Two decades later, long after 35mm film has bit the dust, I currently own the 50.6 mp Canon 5DsR digital single-lens reflex camera, which I bought on sale brand-new for $1,499. But owning the camera by itself doesn't do it. Taking full advantage of digital, I have an ultra-powerful computer that has the best development and enhancement software that consumers can buy, from companies such as Adobe, On1, Skylum and Topaz. Does digital make much of a difference here? Let's take just one small example...

With my Minolta, shooting in low-light conditions with anything even slightly moving required 400 ASA film, showing immense grain that no photo lab could possibly remove. Grain just went with the territory. The 5DsR, with 50 mp stuffed inside a full-frame sensor, can show noticeable digital noise at an ISO as low as 1600. At a setting of 12,800 the noise is beyond awful. But that's not a problem in the world of digital. Noise-reduction programs, such as DxO Deep Prime, Topaz DeNoise and On1 NoNoise not only remove all noise and fringing, but rebuild the image to look sharper than the original file. And as for the creative manipulation of photo images, comparing film to digital is like comparing a paper airplane to the world's most modern passenger jet.

The point I'm making here is that digital is totally open-ended, while mechanical processes are limited. This applies to digital pianos as well, although for the time being it only holds true for the home market. But along that line, when I can afford the successor of the Kawai CA99/79 series, which should be released perhaps in the next two years, I will buy a DP whose sampled/simulated grand piano tones will be more appealing than tones from an acoustic upright.
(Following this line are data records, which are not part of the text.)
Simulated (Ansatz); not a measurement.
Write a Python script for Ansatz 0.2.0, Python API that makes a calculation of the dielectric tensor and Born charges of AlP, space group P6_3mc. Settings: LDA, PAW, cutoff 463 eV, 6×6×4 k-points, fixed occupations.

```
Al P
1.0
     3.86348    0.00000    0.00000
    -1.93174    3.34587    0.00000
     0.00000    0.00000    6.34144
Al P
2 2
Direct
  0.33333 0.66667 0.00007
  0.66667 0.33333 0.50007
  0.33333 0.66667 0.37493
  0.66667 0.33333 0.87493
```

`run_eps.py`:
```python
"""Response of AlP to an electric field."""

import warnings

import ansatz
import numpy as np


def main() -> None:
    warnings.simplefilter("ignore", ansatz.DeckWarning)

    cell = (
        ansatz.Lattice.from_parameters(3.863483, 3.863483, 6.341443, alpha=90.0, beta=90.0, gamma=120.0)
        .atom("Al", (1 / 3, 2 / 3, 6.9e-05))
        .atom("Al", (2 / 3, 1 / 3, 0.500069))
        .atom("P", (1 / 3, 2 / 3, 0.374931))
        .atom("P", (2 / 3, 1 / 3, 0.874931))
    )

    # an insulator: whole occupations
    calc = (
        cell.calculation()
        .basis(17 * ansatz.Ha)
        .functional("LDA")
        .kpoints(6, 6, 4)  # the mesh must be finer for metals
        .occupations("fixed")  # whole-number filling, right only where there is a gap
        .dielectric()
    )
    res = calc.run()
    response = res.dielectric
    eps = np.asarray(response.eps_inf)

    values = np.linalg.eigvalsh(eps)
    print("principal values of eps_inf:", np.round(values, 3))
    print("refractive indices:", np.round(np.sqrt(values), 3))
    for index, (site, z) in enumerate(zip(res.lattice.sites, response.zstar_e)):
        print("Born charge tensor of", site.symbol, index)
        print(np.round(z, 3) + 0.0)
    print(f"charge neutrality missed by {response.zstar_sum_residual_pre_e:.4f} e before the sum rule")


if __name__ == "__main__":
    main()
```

The math, then, is quite simple. Digital has nowhere to go but up; acoustic has nowhere to go...at all.
I agree in principle, but a minor quibble is that images from 35mm film are higher in quality than 6mp digital, and 20 years ago there were fine-grained 400 ASA films. It takes a 3000x5000 pixel scan to capture a 35mm image, or about 15mp. The convenience and immediate feedback of digital imaging is what all but killed 35mm film. It is still used some-- I just shot several rolls myself.

For large format images, say 4x5 film format, film is still highly competitive.

But if a digital piano obsoletes acoustic pianos, I expect the first place it would happen is in the concert hall. The cost of a 9' piano provides an ample asset amount for the sound system that will be needed. This is probably the opposite of the order of defeat of film.

We already are there with organs. Very few people haul actual B3's around any more, and churches with fully digital organs are not uncommon. $3-5K is enough to have a phenomenal digital "pipe" organ at home.

Who knows how long it will take with pianos.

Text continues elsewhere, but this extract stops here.